Why Our Children Can't Read And What We Can Do About It

Diane McGuinness
New York, The Free Press, l997

John Michael Sawyer
Education; Director of the Reading Laboratory
MSU-Bozeman

There is a great debate about how we should best teach reading. Some reading experts advocate a pure phonics method, which consists of teaching the children to decode the alphabet symbols on the page into sound. Others who say the wholeness of language needs to be the starting point of reading instruction emphasize the use of real books and the creation of real literary opportunities, all practiced in reading, writing, speaking, and listening. One could place the methods of teaching reading on a continuum, with five stopping points:

One: a synthetic phonics method, where a code is thoroughly taught prior to actual practice in reading.

Two: applied phonics, where an element of the code is taught, and then the children practice this phonic element by reading a story in which there are many words deliberately written into the text to give the reader an opportunity to practice the particular phonics rule.

Three: phonics and whole language elements are combined. There is a specific phonics curriculum but the students also use "real" children's books and also practice literacy in all four language dimensions.

Four: "Phonics as needed" is where the children use whole books and whole language, but some phonics elements are directly taught if the teacher sees a need. Direct phonics generalizations might be taught through spelling, or as individual children might need them.

Five: In a pure whole language approach, phonics notions are learned intuitively, through much practice in choral reading, chanting, writing with invented spelling, and speech, often in the form of drama.

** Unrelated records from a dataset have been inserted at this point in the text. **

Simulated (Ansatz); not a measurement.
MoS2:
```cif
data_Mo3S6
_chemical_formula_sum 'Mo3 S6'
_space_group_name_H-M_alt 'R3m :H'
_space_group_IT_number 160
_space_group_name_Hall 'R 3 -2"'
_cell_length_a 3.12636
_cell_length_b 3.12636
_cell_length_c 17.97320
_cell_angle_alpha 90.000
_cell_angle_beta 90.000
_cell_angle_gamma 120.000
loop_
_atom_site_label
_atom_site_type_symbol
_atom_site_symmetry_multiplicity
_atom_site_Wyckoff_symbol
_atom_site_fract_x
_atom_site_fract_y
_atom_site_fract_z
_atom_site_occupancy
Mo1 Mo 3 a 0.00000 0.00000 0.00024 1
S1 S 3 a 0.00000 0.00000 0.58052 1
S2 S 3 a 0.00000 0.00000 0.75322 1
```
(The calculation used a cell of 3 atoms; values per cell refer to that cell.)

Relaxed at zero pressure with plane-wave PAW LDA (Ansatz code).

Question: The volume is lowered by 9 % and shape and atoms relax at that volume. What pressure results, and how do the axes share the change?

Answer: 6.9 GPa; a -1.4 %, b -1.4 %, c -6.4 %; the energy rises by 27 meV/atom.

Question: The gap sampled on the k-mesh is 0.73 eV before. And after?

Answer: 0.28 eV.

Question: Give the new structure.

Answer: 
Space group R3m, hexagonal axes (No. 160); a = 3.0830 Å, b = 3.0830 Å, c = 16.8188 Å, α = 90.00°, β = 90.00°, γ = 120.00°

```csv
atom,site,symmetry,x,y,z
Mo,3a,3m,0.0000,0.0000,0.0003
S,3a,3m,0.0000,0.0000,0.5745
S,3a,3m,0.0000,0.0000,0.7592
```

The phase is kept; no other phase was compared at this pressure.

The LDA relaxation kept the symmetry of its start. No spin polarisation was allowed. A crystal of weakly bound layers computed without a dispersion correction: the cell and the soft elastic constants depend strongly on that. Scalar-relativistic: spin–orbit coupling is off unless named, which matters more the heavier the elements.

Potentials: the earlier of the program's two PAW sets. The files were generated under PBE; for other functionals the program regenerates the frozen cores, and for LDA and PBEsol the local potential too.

Many teachers of beginning reading are in the middle of this continuum, individualizing their instruction for each learner, and using elements from all areas. Thus a "real" reading teacher would have both whole language and phonics based lessons in his/her reading curriculum. It is usually the reading theorists who take a purer position and argue that the pole positions reflect the "correct" technique.

Why Our Children Can't Read, And What We Can Do About It, by Diane McGuinness, presents a strong argument for the author's technique for teaching beginning reading through a program in phoneme awareness training that she has registered to herself under the trade name of Allographs. The author is a professor at the University of South Florida and a cognitive developmental psychologist. Her method seems based on both theories of learning psychology and the historical development of modern English from Anglo-Saxon and Norman French. Her book is also an attack on other methods of teaching reading. Dr. McGuinness is especially critical of the Whole Language method, which she believes is causing widespread reading disability: "Writing systems are codes for spoken language. Someone has to teach the code, because most people can't figure it out alone" (101). She also believes many phonics-based systems are also deficient as they either fail to teach the entire code, or fail to teach the code in a manner that the students can understand and apply. Finally, she is critical of professors of reading pedagogy, who, themselves, do not understand the code.

The "correct code", which she owns and has copyrighted under the name Allographs, consists of 43 phonemes in English which are represented by approximately 100 letters or letter combinations. There are 24 letter and letter combinations for the consonant sounds, and 19 for the vowel sounds. The learning of these sound symbol relationships must precede most reading in order that the child have a logical basis for decoding the text into sound. One of the sections of the book describes a method and philosophy for the teaching of these "Allographs." Thus, in the great debate, Dr. Diane McGuiness, and her book Why Our Children Can't Read, would support the theories of the foniks fowks.

What is the correct method, whole language or phonics? The answer is, there are many other factors that affect a child's development as a reader. How much the parents support reading and provide time for reading are important elements, as is the amount of television viewing, the availability of books in the home, access to libraries, income of the family, education of the parents, and, perhaps of greatest importance, the skill of the individual teacher to nurture the child through the processes of emergent and developing literacy. Much of the research suggests that the methods of teaching reading are not as significant as these other factors.

The author argues well and supports her positions with anecdotes about children who fail to learn to read and with reference to specific studies. Still, if children do not practice the skills of reading until they become automatic, they will probably fail to become fluent readers. Currently, the "typical child" practices watching television for four hours a day, and reading for less than ten minutes. This is the problem!